It is about an Earth supremist future.

Well, at least tiki torches are still popular in the 24th century...

Doesn’t that separation attempt to justify the “only ship in the quadrant” line from a film (Final Frontier?)

There's no saving the many times early Trek used quadrant and sector interchangeably.

I find my life is improved immeasurably by ignoring that Star Trek V: The Final Frontier ever happened at all :whistle:

You don't need your pain?
 
I think Deep Space 9 (and the entire Deep Space station program, both the 2360s ones and the K stations from the 2260s) was just a type of starbase, one operating in what the core Federation considered Deep Space. K-7 operated near disputed territory with the Klingons. DS9 operates in neutral space on the border with the Cardassian Union.

This old thread details some of the peculiarities and instances where DS9 is referred to as a starbase. IMO, starbase is just a generic term used by multiple polities to refer to waystations and ports for their star cruisers and spaceships. Some starbases are space stations, some are planetary installations, many are both.

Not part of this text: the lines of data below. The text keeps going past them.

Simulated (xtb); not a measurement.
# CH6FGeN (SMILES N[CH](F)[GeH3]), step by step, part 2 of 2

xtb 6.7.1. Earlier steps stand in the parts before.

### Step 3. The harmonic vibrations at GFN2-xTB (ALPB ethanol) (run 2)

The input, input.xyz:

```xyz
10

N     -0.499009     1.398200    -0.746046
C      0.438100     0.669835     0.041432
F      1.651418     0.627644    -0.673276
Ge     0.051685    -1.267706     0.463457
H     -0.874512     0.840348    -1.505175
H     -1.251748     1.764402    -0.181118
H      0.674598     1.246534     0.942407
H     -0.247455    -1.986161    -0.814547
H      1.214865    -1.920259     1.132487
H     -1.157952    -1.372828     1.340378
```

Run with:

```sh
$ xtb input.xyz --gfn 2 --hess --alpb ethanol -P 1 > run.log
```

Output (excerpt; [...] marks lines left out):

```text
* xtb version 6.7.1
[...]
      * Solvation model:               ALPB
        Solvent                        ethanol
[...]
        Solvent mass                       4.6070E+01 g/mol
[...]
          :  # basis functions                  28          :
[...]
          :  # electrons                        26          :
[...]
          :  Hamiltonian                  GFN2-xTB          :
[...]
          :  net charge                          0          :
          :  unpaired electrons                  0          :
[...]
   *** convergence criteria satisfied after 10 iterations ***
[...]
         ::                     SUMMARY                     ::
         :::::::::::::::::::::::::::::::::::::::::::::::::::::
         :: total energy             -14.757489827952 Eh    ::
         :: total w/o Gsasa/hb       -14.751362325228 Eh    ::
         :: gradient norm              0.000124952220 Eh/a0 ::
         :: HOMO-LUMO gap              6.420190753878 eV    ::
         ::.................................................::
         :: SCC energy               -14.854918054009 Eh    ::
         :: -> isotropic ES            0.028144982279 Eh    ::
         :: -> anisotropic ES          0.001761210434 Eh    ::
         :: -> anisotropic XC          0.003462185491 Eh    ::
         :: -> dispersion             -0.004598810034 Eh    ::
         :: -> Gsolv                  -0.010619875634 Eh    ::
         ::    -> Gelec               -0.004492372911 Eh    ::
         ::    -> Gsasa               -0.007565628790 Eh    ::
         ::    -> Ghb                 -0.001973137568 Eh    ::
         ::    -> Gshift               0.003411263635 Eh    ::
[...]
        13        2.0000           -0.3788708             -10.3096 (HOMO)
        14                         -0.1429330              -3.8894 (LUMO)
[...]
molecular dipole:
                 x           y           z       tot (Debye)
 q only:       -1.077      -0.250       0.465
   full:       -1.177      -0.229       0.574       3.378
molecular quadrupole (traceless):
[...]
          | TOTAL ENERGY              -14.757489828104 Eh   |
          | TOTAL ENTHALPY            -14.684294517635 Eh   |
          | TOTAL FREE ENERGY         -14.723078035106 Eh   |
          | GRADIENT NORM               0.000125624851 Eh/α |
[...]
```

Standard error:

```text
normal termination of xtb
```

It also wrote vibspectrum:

DS9 was called DS9 even in the pilot episode when it was in orbit around Bajor, in Bajoran space. My impression is that DS9 and the Wormhole are also in Bajoran space. Ships undocking from DS9 and heading for the wormhole don't even go to warp speed before they go through the Wormhole.
 
"Deep Space" Stations should border UFP teritory and be the demarcation between "The Frontier" / Open Space and UFP sovereign territory..

Or Deep Space stations are just stations that are outside Federation space; they are either in unclaimed space (K-7) or another sovereign civilization's space (DS9).
 
A deep space station is not in Federation territory.
Canonically, Deep Space Station K7 is inside Federation territory [http://www.chakoteya.net/StarTrek/42.htm]:

SPOCK: Deep Space Station K7 now within sensor range, Captain.

[...]

KIRK: What is the position of the Klingon ship?
CHEKOV: A hundred kilometres off K7. It's just sitting there.

[...]

KIRK: Captain Koloth. About that apology.
KOLOTH: Yes?
KIRK: You have six hours to get your ship out of Federation territory.
(The tribbles shriek, Koloth makes a hasty bow and practically runs out of the room with Korax.)​
 
For whatever it's worth, in the novelverse Bajor joins the Federation and DS9 retains it's name.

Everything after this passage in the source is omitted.